It’s hard to be alone, but there is a difference between being alone and being lonely. Alone can be a good thing, at least sometimes, but lonely is another story. It can be depressing and difficult to see ahead to a future where you won’t always feel that way.

It’s a vicious circle really, because the lonelier one feels, the needier he or she tends to become, and neediness is not very attractive. The first thing to do is to make sure you include other people in your life and stay active, even if it means spending time with people that provide no opportunity for romantic interests.

Concentrate on making friends for now so you have someone to talk to, share coffee with, see a movie with, go shopping with, or invite over to eat with you occasionally. Such relationships can be a lot of fun and they often turn into very close friendships.

It’s also good to surround yourself with friends so you’ll have people around to advise you. You won’t be as tempted to jump into a relationship with the first person that comes along and you won’t be willing to settle for someone that isn’t right for you if you aren’t completely alone. You’ll also have people who care about you that will tell you if they think someone doesn’t have your best interest at heart.

Loneliness can be painful, but you are the only one that can do something about it. I know it’s much easier to say than it is to do, because I’ve been there myself. I spent a good deal of time being lonely before I met my husband. When I forced myself to stop sitting home alone being depressed, every area of my life improved. As I began enjoying myself with friends and taking better care of myself, I realized that I didn’t need someone else to complete me.

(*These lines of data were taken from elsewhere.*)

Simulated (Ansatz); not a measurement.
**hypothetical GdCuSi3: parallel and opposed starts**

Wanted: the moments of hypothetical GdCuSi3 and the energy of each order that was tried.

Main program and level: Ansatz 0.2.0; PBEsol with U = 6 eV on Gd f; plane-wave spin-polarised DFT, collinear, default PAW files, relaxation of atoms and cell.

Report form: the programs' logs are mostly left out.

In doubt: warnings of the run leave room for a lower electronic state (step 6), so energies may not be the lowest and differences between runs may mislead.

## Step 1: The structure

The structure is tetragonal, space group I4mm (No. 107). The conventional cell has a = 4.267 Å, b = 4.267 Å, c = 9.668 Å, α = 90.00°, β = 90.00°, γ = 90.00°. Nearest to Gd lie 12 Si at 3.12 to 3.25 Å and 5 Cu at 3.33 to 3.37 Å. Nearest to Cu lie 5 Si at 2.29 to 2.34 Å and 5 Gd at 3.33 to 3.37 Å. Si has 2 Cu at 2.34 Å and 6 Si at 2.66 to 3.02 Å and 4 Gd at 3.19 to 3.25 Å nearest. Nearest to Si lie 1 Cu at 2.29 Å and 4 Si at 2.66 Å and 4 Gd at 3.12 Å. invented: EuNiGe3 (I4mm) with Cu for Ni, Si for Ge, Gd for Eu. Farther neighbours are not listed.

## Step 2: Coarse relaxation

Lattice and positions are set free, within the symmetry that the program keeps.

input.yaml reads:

About a year later, I met my husband, but we were just friends. We met through mutual acquaintances and hung out together, neither of us ready for a relationship. We were friends for quite some time before we ever got together, but I wouldn’t have met him at all if I had still been sitting home alone all the time.

While you may not meet your future spouse, you may very well make some great new friends. You’ll also be more confident and better prepared if someone interesting does come along.